Year:                               1948

Director:                         Lord Laurence Olivier

Associate Producer:          Reginald Beck

Asst Producer:                  Anthony Bushell

Script:                             Alan Dent. (from Hamlet by William Shakespeare)

Cinematography:              Desmond Dickinson

Editing:                           Helga Cranston

Art Direction:                   Carmen Dillon

Costume Designer:            Roger Furse

Music:                              William Walton

Sir Laurence Olivier's 1948 version of Hamlet sets the standard for film version of the play about the Danish prince. Much as he did with Henry V, Sir Laurence cuts some significant plot points and characters from Shakespeare's play, but it is done to concentrate the focus of the film on the brooding prince. He removes as much as 50% of Shakespeare's script. Major characters, including Fortinbras, Rosencrantz and Guildenstern are excised altogether. Without Fortinbras he can dispense as well with Voltemand and Cornelius. The recitation of the sack of Troy is deleted, as is all of The Murder of Gonzago except the dumb show, that is to say, the hackneyed theatrical tradition denigrated by Hamlet himself but which the Players perform anyway.

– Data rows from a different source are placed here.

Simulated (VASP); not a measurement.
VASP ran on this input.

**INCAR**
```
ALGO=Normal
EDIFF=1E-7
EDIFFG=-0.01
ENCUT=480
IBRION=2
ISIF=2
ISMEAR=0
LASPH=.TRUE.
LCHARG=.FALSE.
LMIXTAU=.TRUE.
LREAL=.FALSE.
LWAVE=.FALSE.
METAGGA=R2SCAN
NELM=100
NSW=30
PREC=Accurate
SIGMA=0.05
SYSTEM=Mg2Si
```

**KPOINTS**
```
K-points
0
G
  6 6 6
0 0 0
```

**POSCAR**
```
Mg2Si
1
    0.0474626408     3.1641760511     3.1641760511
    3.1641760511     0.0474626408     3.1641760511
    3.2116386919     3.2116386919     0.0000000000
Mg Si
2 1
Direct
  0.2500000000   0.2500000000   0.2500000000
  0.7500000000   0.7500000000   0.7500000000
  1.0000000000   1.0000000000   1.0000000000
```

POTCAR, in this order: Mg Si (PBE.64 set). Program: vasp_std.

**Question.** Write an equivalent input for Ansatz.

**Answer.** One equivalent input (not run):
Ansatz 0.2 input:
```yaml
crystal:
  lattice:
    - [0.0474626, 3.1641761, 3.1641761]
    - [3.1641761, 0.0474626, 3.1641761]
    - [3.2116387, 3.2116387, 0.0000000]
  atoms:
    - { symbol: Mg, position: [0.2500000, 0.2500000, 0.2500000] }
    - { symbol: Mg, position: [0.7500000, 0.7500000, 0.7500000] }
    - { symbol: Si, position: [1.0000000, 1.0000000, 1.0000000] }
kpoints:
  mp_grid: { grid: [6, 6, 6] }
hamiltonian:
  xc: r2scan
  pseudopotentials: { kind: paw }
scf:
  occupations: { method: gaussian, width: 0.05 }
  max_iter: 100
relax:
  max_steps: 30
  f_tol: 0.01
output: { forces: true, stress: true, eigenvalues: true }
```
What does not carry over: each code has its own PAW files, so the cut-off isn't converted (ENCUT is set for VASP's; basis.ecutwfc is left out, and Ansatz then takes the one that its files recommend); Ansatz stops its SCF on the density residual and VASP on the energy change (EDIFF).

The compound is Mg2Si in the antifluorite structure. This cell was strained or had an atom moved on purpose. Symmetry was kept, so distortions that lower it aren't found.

Scenes are switched about, major speeches replaced by single lines, other speeches reconstructed as a collage put together from different parts of the play. The result is a sterling masterpiece, a beautifully functioning art , all of whose components, acting, words, blocking, camerawork, scenery and music are brilliantly combined. I for one am convinced that Shakespeare would have approved.

Make no mistake about it, this is Sir Laurence's film all the way. He brings an amazing breadth to character who disintegrates from a happy and sensitive man into a tormented and lost soul. There are some other great performances including Eileen Herlie who plays the Queen and is Sir Laurence's mother in the film despite being thirteen years his junior, a young Jean Simmons is luminous as Ophelia and Basil Sydney is effective as the villainous Claudius. Horror film notables Peter Cushing and the now Christopher Lee also appear as does Stanley Holloway. The film was a major success and it helped earn Sir Laurence his only competitive Oscars in 1948 as Best Actor and as producer on the Best Picture award in addition to two others for Best Art Direction (B&W) and Best Costume Design (B&W). He is also the only Best Actor Oscar winner to direct himself to the award.

Olivier's take on Shakespeare's story of madness and murder most foul is unmistakably cinematic -- he takes full advantage of the medium, avoiding the trap of merely filming a play as some Shakespeare adaptations do, with monologues delivered as internal thoughts heard in hushed voiceovers. He occasionally uses dizzying camerawork to show Hamlet's inner turmoil, a trick that could never have worked on stage. The setting, lighting, and cinematography are wondrous setting the sombre and Gothic tone.

Some notable scenes for me include the sequence where the Ghost appears. Olivier uses sound and voice to create the disorientation that Hamlet and others feel when in the presence of the supernatural for a great creepy effect. Another arresting scene is when Laertes and Claudius are planning the murder of Hamlet. It starts with a close shot of the duo but slowly backs away, as if it wants to separate itself, and the audience, from the bloody deeds being discussed.

Olivier's Hamlet is of the more cunning/less mad variety, and it's probably because his Hamlet is already on a somewhat even keel that Olivier felt he could do away with Hamlet's buddies Rosencrantz and Guildenstern, who usually act as a bit of ballast for an increasingly mad Hamlet. And Olivier's Hamlet ends on a rather less doomed note than most productions do: His mother, Gertrude (Eileen Herlie), drinks from the poisoned goblet of wine not accidentally but deliberately, sacrificing herself for her son, a spin I haven't seen before, making her death more noble than tragic. And since Olivier also eliminated the warmongering neighbour of Elsinore, Fortinbras is no longer poised to steal the throne at the death of both the king and his heir, Hamlet.

Scenery, staging, decor, setting and camerawork in the Olivier production are of the highest artistic quality, not so much in the technical sense as in their capacity to stir the imagination. This is in vivid contrast to so much of modern cinema where the intention appears to be to drug the imagination.

In a good film the camera itself is alive, another actor in its own right. The high level of interest maintained by the camera work has the result that all things, such as bells, fogs, steep ascents, dark shadows, suggestions of distances and vistas, convey the idea that, although the film was made in an actual 20th century Elsinore, it functions more effectively as a realm of dreams than anywhere else .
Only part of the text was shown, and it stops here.